By Donella Meadows
–November 28, 1996–
About two years ago Ray Anderson was happily running his company, when he received what he calls a “spear through the heart.”
The company, Interface, makes carpet tiles — carpet you lay down in squares. In 21 years Anderson built up a business with 26 factories in six countries, customers in 110 countries, 5800 employees, and nearly a billion dollars in annual sales. Everything was rosy, until his research director asked him to address a staff meeting with an environmental vision for the company.
“I sweated for three weeks over what I would say to that group,” says Anderson. Just then someone sent him Paul Hawken’s book “The Ecology of Commerce.” In it Anderson found his vision and his spear.
Hawken’s book opens with a description of the night he stood up to receive an award for his own company’s environmental excellence. Looking at the impact of his business on the earth, Hawken realized that he deserved no such award — and no company did.
The book goes on to list the many ways in which the human economy violates the laws of the planet. We mobilize an increasing amount of stuff from the earth’s crust and spit it out as waste. We pour poisons into our own life support systems. We draw down an unreplenished supply of fossil fuels and in the process derange the atmosphere.
Anderson, an engineer from Georgia Tech, got the message. His carpet tiles are nylon and polyvinyl chloride, made from oil through polluting processes. They last forever in landfills. His business is not an asset to the planet and it’s not sustainable.
That was the spear through the heart.
But Hawken’s message is not a doomsday cry, it’s a challenge. “Industry, the largest, wealthiest, most pervasive institution on earth, must take the lead in saving the earth from man-made collapse,” he says.
Anderson went right to work on that challenge. First came the speech to his staff. He said his vision was “to make Interface the first name in industrial ecology, worldwide, through substance, not words. To convert Interface into a restorative enterprise — putting back more than we take from the earth. To achieve sustainability and then to help others achieve sustainability, even our competitors.”

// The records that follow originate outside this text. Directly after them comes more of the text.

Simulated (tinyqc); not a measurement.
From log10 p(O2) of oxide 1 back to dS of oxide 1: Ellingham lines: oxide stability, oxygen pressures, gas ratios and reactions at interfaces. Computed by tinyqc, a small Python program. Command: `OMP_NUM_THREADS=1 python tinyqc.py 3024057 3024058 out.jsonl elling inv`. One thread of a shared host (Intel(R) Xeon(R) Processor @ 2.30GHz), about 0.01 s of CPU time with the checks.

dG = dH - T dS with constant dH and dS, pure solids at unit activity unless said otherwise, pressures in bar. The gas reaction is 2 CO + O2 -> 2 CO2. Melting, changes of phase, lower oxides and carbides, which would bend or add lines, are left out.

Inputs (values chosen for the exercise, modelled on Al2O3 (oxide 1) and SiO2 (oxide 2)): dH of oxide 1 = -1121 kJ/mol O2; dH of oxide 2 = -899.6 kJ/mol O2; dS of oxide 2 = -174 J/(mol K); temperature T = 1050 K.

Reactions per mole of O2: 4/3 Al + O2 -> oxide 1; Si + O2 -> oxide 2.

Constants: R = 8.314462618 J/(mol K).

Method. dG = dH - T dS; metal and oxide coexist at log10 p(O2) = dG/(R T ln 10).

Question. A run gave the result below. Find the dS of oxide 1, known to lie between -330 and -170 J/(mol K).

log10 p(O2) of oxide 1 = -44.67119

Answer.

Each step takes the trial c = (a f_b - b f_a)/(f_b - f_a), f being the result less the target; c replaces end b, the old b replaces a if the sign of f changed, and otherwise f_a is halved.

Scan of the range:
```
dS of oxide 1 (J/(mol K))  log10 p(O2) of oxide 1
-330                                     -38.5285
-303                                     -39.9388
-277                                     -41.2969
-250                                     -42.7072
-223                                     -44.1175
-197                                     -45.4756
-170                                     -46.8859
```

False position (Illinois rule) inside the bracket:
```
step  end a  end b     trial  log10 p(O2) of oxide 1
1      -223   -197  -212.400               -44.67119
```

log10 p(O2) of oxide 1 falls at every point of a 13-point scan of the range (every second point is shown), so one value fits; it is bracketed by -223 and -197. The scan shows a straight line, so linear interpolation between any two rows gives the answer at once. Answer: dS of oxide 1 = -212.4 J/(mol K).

Anderson says the speech “surprised me, stunned them, and galvanized us into action.” Two years later Interface is proceeding to clean up its act with hundreds of projects along seven broad fronts.
One front is to run the company on benign energy sources, so “we never have to take another drop of oil from the ground.” That means renewable energy and before that radical energy efficiency, “so we can afford the investment in alternative sources.” Interface is working with Rocky Mountain Institute, Georgia Tech and Georgia Power to figure out how to do it.
Another goal is zero waste. Anderson’s engineers found 25 different waste streams coming out of one factory and calculated that eliminating them company-wide could save $70 million in disposal costs. So far, by source reduction and recycling, they have captured $20 million of that — which is paying for much of the rest of the effort.
Closed-loop recycling is another goal. Early on Anderson’s team came up with the idea of leasing carpet instead of selling it. Customers will not buy a carpet, they’ll rent one. Interface will own it, maintain it, take it back when its useful life is over and recycle it into new carpet. “Nylon molecules are very precious,” says Anderson. “We want to spend the rest of our days harvesting yesteryear’s carpets and recycling them, with zero scrap going to the landfill and zero emissions into the ecosystem — and run the whole thing on sunlight.”
That’s both a financial and a technical challenge. Banks are having a hard time with the concept of a perpetual lease. And the process of separating carpet from backing and reclaiming both works only in the lab so far. Anderson is asking his suppliers — the biggest chemical companies in the world — to help him pull this one off.
Some of his business friends think he’s crazy. They’ve been giving him books that counter Hawken and other environmentalists, books that say forget it, this doomsday stuff is hype, there’s no problem. Anderson has read them soberly and considered the odds. He calls one side of the argument “alarmist” and the other side “foot draggers.”
“The alarmist perceives the earth to be in crisis, sees our actions as totally inadequate, and predicts the outcome to be collapse. The foot dragger perceives things as not so bad, even getting better, sees our actions as good enough, maybe too good — meaning expensive and misguided — and sees the outcome as an abundant future for all. Here’s the paradox: the surest way to realize the alarmists’ outcome, collapse, is to accept the foot draggers’ view. The surest way to realize the foot draggers’ outcome, abundance, is to believe the alarmists’ view that we are in trouble and have to change.”
So he’s changing. The amazing thing, you discover when you meet Ray Anderson, is that he is having a blast. He and his colleagues are thrilled by the vision, excited by the challenge.
“We are all part of the continuum of humanity and life,” Anderson said in a recent speech to other corporate CEOs. “We will have lived our brief span and either helped or hurt that continuum and the earth that sustains all life. It’s that simple. Which will it be?”